ONTARIO
SUPERIOR COURT OF JUSTICE
COURT FILE NO.: 08-7057
DATE: 2012-10-02
B E T W E E N:
JULIET CLARKE, JUNIOR CLARKE, JAYLEN CLARKE, DANIELLE CLARKE AND DARREN CLARKE, minors under the age of 18 by their litigation guardian Juliet Clarke
Derek Wilson, Counsel for the Plaintiffs
Plaintiffs
- and -
DANIELLE ARENA, VINCENT GIAQUINTO, JOSEPH BRUCE BEGGS, ROBERT EVANS MCLEOD, SIRKKA PARTANEN, REINO PARTANEN, PETER DILLON, BRIAN ANDERSON, B&C ANDERSON HOLDINGS LTD., JOHN DOE, JANE DOE AND THE DOMINION OF CANADA GENERAL INSURANCE COMPANY
J. F. Fitzpatrick, Counsel for the Defendant The Dominion of Canada General Insurance Company / Moving Party
F. A. DeSantis, Counsel for the Defendant Joseph Bruce Beggs and Robert Evans McLeod / Responding Parties
No one else opposing
Defendants
HEARD: October 2, 2012
REASONS FOR RULING
Campbell J.
[ 1 ] This is a motion for summary judgment by the defendant, The Dominion of Canada General Insurance Company (Dominion) dismissing all claims and cross-claims against it and for costs. The defendants Joseph Bruce Beggs and Robert Evans McLeod (Beggs) oppose the motion. No other party opposes.
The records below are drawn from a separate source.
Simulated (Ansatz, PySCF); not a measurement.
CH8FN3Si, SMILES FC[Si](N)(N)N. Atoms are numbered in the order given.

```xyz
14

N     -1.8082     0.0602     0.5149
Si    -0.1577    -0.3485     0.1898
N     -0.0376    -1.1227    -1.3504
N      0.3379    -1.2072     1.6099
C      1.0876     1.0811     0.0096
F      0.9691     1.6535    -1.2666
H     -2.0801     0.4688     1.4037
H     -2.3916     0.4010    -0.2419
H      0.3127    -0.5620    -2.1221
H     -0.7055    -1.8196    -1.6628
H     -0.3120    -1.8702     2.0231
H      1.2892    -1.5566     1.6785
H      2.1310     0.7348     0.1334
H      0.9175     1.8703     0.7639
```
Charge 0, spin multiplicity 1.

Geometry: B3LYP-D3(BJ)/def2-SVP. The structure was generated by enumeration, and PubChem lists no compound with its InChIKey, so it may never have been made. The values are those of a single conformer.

[ 2 ] This proceeding arises as a result of a multi-vehicle M.V.A. that occurred on the 401 on November 24, 2006. The accident ultimately involved five vehicles (or six, if Beggs is to be believed) and was precipitated by the plaintiff’s Lexus being hit from behind by another vehicle, then spinning out of control and striking the other vehicles.
[ 3 ] The issue for this motion is whether the first contact between two of the vehicles occurred as a result of Mr. Beggs hitting Ms. Clarke from behind as he was changing lanes or whether, as he asserts that a mystery vehicle (that none of the other five witnesses agree existed) was the primary at-fault vehicle which hit the Clarke Lexus, thus causing her to hit him and three other vehicles.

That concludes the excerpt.